Digital audio is most commonly a series of scalar integer values called ‘samples’. A typical microphone will measure the intensity of air pressure against the microphone N times per second, where ‘N’ is called the sample rate; if the sample rate is 16 kilohertz, then you will have 16,000 samples per second. Image 1 shows a typical ‘waveform’ of digital audio. Image 2 shows that as you zoom in, you see that the audio looks like a wave. In Image 3, we’ve zoomed in even further, and can see that in fact the audio is a series of ‘points’ which we then interpolate between, to give the illusion of a continuous measurement.



It’s worth briefly noting the important specialized terms that we will be using later on. These definitions are simplified and sometimes contain outright lies (I will attempt to note when I have simplified something); they are intended to provide a conceptual handle on what’s being done.

  • acoustic model : A model which takes audio as input, and gives a probability distribution over phonemes as output.
  • phoneme : A phoneme is a fundamental unit of speech production. When you say “cat”, it is pronounced (in Arpabet) K AE T. K, AE and T are phonemes.
  • phone : An actual example of someone saying a phoneme.
  • lexicon : Speech relies on a (mostly) hand-curated list of pronunciations called a “lexicon”. The lexicon will contain hundreds of thousands of words and their phonetic transcription.
  • language model : A model which takes a sentence as input and gives a likelihood of observing that sentence. The sentence “the cat in the hat” is much more likely than “cat the in hat the”, and a good language model will assign the first sentence a (much) higher likelihood.
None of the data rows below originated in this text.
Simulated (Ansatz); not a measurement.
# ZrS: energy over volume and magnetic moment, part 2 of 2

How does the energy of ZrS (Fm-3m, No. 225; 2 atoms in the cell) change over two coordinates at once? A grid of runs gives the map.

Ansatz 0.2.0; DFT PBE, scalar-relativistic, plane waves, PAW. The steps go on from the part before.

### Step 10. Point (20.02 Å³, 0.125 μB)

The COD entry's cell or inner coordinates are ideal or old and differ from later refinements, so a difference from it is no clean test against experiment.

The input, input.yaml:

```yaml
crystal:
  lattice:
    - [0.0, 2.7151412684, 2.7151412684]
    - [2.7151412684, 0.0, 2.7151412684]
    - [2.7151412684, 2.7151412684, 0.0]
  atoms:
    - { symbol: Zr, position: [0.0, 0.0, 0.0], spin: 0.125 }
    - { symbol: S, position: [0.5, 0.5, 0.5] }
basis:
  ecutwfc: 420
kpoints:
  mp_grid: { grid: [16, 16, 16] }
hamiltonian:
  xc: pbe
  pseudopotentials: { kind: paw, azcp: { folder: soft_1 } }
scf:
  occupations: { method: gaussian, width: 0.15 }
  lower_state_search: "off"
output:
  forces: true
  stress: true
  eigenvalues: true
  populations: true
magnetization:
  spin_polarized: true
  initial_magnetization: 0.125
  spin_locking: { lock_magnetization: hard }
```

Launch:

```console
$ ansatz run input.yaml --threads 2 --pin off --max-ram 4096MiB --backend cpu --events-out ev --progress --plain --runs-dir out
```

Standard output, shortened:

Decomposition into Language and Acoustic Model

The framing argmaxwP(W∥A) is nice, but challenging to model properly. It also doesn’t allow us to use written text (e.g., from books or the internet) to improve our accuracy. However, by reframing the problem as argmaxwP(W)P(A∥W), or “find the sentence for which the audio is most likely”. In speech recognition terms, we have now decomposed the problem into a language model ( P(W) ) and an acoustic model. This is great for a number of reasons. The statistical modeling problem P(A∥W) is much less sparse, so you can train more accurate models with less data. The language model can be trained on huge volumes of raw text (e.g., all books ever written, the internet, or data from the specific domain that you care about), allowing us to improve our accuracy by adding a statistical prior based on our knowledge of what words are commonly said in what order and what we expect you to be talking about.

This explanation is heavily simplified, and diving into the details will make many of the assertions make much more sense.

How Acoustic Models work

An acoustic model works roughly like this:

  • the audio is cut up into 10ms chunks called frames
  • the frame is transformed, using signal processing, into a condensed set of features (a typical feature set might be 40 mel-frequency cepstral coefficients, with 7 frames of context on each side)
  • the features are then fed into the acoustic model (typically a deep neural network), which outputs the likelihoods of each phoneme.

There are some important simplifications in this explanation. First, there are other approaches, most notably “connectionist temporal classification” approaches, which are currently transition from research into industry. A later section will discuss this approach. Second, the output targets of a typical feed-forward deep neural network acoustic model are actually context-dependent targets in a phonetic tree, but conceptually it’s reasonable to just thing of the model as producing phone likelihoods.

Acoustic Model training

Acoustic model training, conceptually, is straight-forward to explain.

Given a training set of transcribed audio, you use a bootstrap acoustic model to run “forced-alignment”. Where you get the bootstrap model is a topic for another blog post. Aligning your audio will result in a phone label for every 10 ms frame in your training set. These labeled frames are then fed to your neural network for training. The specifics of this training process involve an extraordinary amount of dark art, complexity, and careful tuning.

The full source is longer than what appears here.